For one of LakeDrops enterprise customers we've developed a fairly complex set of intranets with Drupal 9, where one of the sites is a content hub with tens of thousands of nodes and taxonomy terms that get maintained, reviewed and published on that hub. All other sites require those entities in read-only mode as well, and we've chosen the great module Entity Share to easily synchronize all entities from the hub to all other sites.
While this is working really great, we hit a big wall when rolling this out into production. The synchronization process kicked off successfully, only to fail badly after a couple of seconds.
Entity share uses Drupal's JSON-API to exchange all the information between the content hub and the clients, who want to receive the content entities. Therefore, it uses http requests to receive entity lists and afterwards the entities themselves, of course only those that haven't been synchronized yet or have been updated since the last synchronization. For such a large content hub, this results in a huge number of http requests from a single source to always the same destination. That said, after a few hundred 200 responses as expected, we suddenly only received 503 error codes - and no entities any longer.
The Drupal error log of the content hub contained no indication of what was going on. Those requests for which we received 503 responses didn't even get to that Drupal site at all. They must have been rejected somewhere upstream in the IT stack of that international enterprise, which is completely unknown to us, the Drupal development team.
Opening issues in Jira, a number of phone calls, plenty of emails back and forth, and several hours later we've had more questions unanswered than at the beginning of that process. Whereas, the explanation seems obvious: there is either a request limit or a WAF (web application firewall) involved, either of which got triggered by the request pattern that we submitted. Just finding out what exactly it is, who is in charge and which form we should fill out for the change request caused more headache than hope for a resolution. To make things worse, there have been several departments in various countries waiting for the result, as they booked their own time for the review of our setup. A quick fix was needed.
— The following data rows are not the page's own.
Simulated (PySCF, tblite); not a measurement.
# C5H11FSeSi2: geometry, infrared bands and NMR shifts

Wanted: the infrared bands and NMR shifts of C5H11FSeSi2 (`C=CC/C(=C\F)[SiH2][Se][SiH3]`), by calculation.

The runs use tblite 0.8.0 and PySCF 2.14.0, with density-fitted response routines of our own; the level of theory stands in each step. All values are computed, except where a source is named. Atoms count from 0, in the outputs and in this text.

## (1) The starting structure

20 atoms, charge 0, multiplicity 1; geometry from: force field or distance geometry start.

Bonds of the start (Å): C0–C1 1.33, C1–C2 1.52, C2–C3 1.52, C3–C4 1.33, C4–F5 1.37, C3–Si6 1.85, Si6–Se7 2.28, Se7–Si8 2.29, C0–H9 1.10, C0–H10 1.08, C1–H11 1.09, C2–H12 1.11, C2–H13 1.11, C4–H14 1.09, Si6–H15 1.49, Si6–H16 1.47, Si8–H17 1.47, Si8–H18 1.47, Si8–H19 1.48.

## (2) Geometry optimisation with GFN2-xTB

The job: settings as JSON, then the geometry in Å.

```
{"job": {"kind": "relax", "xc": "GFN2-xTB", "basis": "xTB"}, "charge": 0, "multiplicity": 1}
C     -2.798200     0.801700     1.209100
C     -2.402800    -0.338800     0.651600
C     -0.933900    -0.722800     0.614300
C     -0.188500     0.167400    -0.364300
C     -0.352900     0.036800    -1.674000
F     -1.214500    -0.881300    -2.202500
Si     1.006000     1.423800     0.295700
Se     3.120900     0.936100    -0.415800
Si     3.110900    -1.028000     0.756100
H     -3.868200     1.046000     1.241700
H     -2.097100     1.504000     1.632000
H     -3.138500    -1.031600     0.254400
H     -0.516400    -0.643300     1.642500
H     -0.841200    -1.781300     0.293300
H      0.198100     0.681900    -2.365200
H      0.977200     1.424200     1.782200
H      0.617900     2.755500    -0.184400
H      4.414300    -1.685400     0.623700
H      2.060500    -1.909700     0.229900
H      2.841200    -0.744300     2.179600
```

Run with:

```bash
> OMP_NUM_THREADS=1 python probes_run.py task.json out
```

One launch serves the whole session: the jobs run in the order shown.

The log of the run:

As it happened, all involved Drupal instances - the content hub and all clients reading from it - are located in the same LAN and can communicate to each other. So, why not requesting the content internally, i.e. from a client Drupal site to the content hub, without using the official domain and route through the full IT stack? Because that requires the content hub to run its own web server to receive http requests and respond to them. Asking IT to set up one for us, would have been equally difficult to explain, if not impossible.
That's where Drupal's CLI tool drush came to help. For whatever reason, drush has a built-in web server implemented in PHP, which of course was available in the existing infrastructure. So, we decided to give it a try, still being sceptical if it could handle the huge load from all the clients for all those entities:
$ > drush runserver 8080 [notice] HTTP server listening on 127.0.0.1, port 8080 (see http://127.0.0.1:8080/), serving site, sites/default [Fri Jul 15 14:22:52 2022] PHP 7.4.30 Development Server (http://127.0.0.1:8080) started
That's all, no further configuration or setup required. This uses the existing Drupal site settings, accesses the database just like with a LAMP stack and best of all, it doesn't interfere with the existing infrastructure which is still served in parallel, while Drush's built-in web server responds to the internal requests from the entity share clients. They only needed to be re-configured to talk to the internal IP-address of the content hub instead of its public domain, and that was it.
But wait, this crashed after 4 hours! Why? Because the web server contained a hard-coded timeout of 14400 seconds. Well, no problem, creating a pull request in Drush's GitHub repository to remove that timeout, and only 5 hours later Moshe Weitzman accepted it and merged the change into Drush.
Problem solved, customer is happy, deadlines haven't been missed, and Drupal's strength has been demonstrated again. Thanks!